The underpinnings of this spotty and tepid recovery have been improving consumer confidence due to recovery in home prices and a rising stock market (I continue to find it remarkable that many people treat stock market levels as a proxy for the health of the economy). Employment and wage improvements are tepid, but consumer borrowing (student loans, auto loans, housing) have helped drive spending.

With home price appreciation being touted as a sign that all is better, the peculiar dismissal by Bernanke of the recent sharp rise in mortgage rates is another sign of how disconnected the Fed is. I have two friends who are looking for homes and both were freaked out by the rate rise even prior to the latest ratchet up since the FOMC meeting. The increase might well produced a last hurrah as buyers rush to get deals done out of fear that interest rates are running away from them. But several posts tonight give concrete evidence of how much damage has likely already been done to the housing “recovery,” although it will take several months to translate into price and activity data.

First is from Housing Wire, in which Fannie Mae’s chief economist takes issue with the notion that 4% mortgage rates is nothing to be concerned about:

Fannie Mae Chief Economist Doug Duncan said the concern should be less about what the rates have risen to and more about the speed at which they are rising.

Duncan noted that in 1994, for instance, rates rose 2% over a 12-month period, resulting in a huge impact on home prices, which fell significantly.

“If the rise happens rapidly, it tends to have an impact,” said Duncan, who added that once rates rise 100 basis points, home sales may begin to slow.

Um, looking at Bloomberg, the 30 year fixed is at 3.51%, up 76 basis points in a mere month, and a smidge over 100 since March. So we are already in the danger zone.

Michael Shedlock has a report from the trenches that the actual increases are worse than the increase in rack rates like those reported by various data services ise would lead you to believe. From his buddy Michael Becker:

As bad as Treasuries are selling off, the sell off in MBS is much worse. I looked at some charts this morning and the prices of Fannie Mae and Ginnie Mae coupons continue to drop.

The FNMA 3.5 coupon was trading at 106 22/32 on May 2nd, and this morning it was trading at 99 9/32. Ginnie Mae is worse. The GNMA 3.5 coupon was trading at 109 1/32 on May 2nd, and this morning it was trading at 99 24/32.
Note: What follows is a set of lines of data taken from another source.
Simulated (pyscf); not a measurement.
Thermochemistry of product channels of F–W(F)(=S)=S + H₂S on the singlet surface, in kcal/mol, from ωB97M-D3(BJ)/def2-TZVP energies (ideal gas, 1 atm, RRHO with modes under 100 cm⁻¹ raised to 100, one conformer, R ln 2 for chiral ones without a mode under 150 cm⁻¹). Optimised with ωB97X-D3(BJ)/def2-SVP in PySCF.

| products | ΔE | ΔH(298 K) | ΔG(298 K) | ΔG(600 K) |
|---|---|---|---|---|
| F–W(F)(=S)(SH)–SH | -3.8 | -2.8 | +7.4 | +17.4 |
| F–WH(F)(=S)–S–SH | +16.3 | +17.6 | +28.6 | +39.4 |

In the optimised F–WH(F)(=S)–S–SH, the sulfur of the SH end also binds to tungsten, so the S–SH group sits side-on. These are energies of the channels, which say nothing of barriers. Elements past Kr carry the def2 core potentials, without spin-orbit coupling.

In terms of interest rates, I locked an FHA purchase on May 2nd and the rate was 3.25%, and that rate carried a 2 point lender credit to help pay for closing costs. In order to get the same deal today, (a 2 point lender credit) the rate would have to be 5% today.

This as an apples to apples comparison illustrates that FHA rates have increased 1.75% in 7 weeks. You could get 4.625% on an FHA purchase, but you wouldn’t get any closing cost help.

I was locking well qualified borrowers at 3.50% on conventional loans (Fannie Mae) at the beginning of May, and now they are looking at 4.875%.

Most of this pain has occurred since the FOMC meeting last Wednesday, and I am sure the talking heads at CNBC have no idea how much interest rates have spiked. They keep saying that housing is strong enough to withstand this rise in rates, but I think they are deluding themselves.

I have people who I pre-approved for a mortgage early last week prior to the FOMC meeting, and now that they are getting their contracts accepted and ratified are shocked to learn mortgage rates have spiked one percentage point in just the last few days.

So we are actually well beyond the rate rise increase level that Doug Duncan saw as dangerous to the health of the housing market. He warned about 200 basis points in a full year as being a destructively fast rise. Becker is seeing 175 basis points in less than two months. Shedlock drives the point home (pun intended):

A one percentage point rise in rates affects affordability by 10-11%. With mortgage rates up 1 3/8 to 1 3/4 points, that equates to a rise in monthly payments (or a drop in affordability) by as much as 17%. Anyone who stretched to buy is no longer qualified unless they locked some time ago.

Clusterstock cites a different set of concerns from Paul Diggle of Capital Economics:

1. The double digit price gains we’ve seen recently are not sustainable. “If prices continue rising at 12.1% y/y – the latest CoreLogic reading – housing will be overvalued relative to rents within the next few months and relative to incomes in early-2015. And combined with the assumption that mortgage interest rates settle at their current 4.2% level, mortgage servicing costs will rise by 2%-3% of income each year.”

2. The home price gains have already made it harder for investors to find “bargains.” It will take some time before traditional homeowner demand makes up for the decline in investor demand and this should slow the pace of home price gains.

3. Inventory seems to have bottomed and “sellers are starting to return in greater force.”

Diggle does not mention that the investors will also be freaked out about the sudden decline in affordability, since some will have a sale to a real end buyer as their exit (as in at these levels, rental yields alone won’t meet their return targets, they also need capital appreciation, and that means selling it eventually to a non-investor). A further issue re investors is despite the fact that they are typically described as “all cash,” that simply means they aren’t financing with a mortgage. The fact that Berkshire Hathaway has stepped in and is offering warehouse lines (18 to 24 months) to buyers in a portfolio size range they saw as underserved (this is from memory, but I believe it was $5 to $25 million) strongly indicates that the bigger fish were using credit too.

Now that does not mean we won’t see solid housing numbers for the next couple of months. We won’t see much impact from the Fed’s moves in the releases out today, since they cover April and next month (as indicated above) might still be buoyant due to buyers either locking in favorable rates or rushing to buy before rates rise further. But it’s hard to see how you can be that optimistic about housing going forward after the Fed managed to botch its strategy, its communications, or both, and inflict a rate shock.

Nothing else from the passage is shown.